Have you noticed that when a high-profile or public figure makes a mistake, the first reaction we have is to call for him to be fired or forced to resign? Let me first clarify that when I say “we,” I mean the collective voice that includes the media, interactions on social media platforms, and personal exchanges at dinner parties and around the water cooler.
It’s one thing to fire someone because of an egregious or highly immoral offense–there are certainly plenty of examples in which job termination is well justified–but our society seems to have a lynch mob mentality rather than a desire to help someone improve or develop as a person. I find this knee-jerk attitude troubling, because it’s creeping into the workplace and squashing the spirit of innovation.
A Primetime Example: NFL Commissioner Goodell
There have been several examples of highly publicized firings and calls for resignations this year in particular, involving high-ranking government officials, CEOs, and professional coaches, among others. And thanks to social media, even ordinary people caught in unfortunate workplace situations have been thrust into the spotlight and their stories aired for public judge and jury.
Maybe it’s human nature, but we seem to have a need to symbolize a wrongdoing by holding up a single person to blame. One person has to be held accountable with a price to pay: his job, and worse, his dignity. Even if their employment wasn’t terminated, we run transgressors through the wringer with such force that their reputation is permanently tainted. All over a mistake. Perhaps nothing malicious or even illegal, but an error in judgment or an action that led to an undesirable outcome.
Firing someone is often not only unavoidable but necessary, especially for a continuous lack of performance or offenses that intentionally harm a person or the organization. It might not be as exciting or popular–especially when you’re under pressure to take swift action–but why don’t we talk about helping someone make the necessary changes to become a better employee or leader? We seldom hear all the facts behind a mistake once it’s made public, and that mistake could likely be a result of many decisions made along the way.

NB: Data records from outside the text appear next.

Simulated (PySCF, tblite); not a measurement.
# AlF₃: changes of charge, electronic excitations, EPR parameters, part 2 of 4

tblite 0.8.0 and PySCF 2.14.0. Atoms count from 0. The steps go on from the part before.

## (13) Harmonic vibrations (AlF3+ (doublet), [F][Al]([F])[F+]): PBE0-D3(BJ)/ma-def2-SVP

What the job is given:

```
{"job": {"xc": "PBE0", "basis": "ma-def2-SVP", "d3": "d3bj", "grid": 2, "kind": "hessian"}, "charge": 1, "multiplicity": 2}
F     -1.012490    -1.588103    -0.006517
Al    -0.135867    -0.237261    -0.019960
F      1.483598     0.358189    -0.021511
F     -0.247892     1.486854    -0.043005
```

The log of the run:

One of the biggest HR-turned-PR scandals this year was NFL Commissioner Roger Goodell’s mismanagement of the Ray Rice domestic violence investigation. I think we can all agree that something as awful as what happened on that video deserved a much more swift and serious punishment than what he initially handed to Rice. But what we don’t know is what role his bosses–the owners of the NFL teams–had in determining the actions taken. Rice was the person who committed the atrocious offense, but we as a society wanted Goodell to be fired along with him. Do you wipe away a lifetime of accomplishments and tear him down based on a case of poor judgment or a bad decision, or do we help him and the NFL learn from the mistake and become better leaders?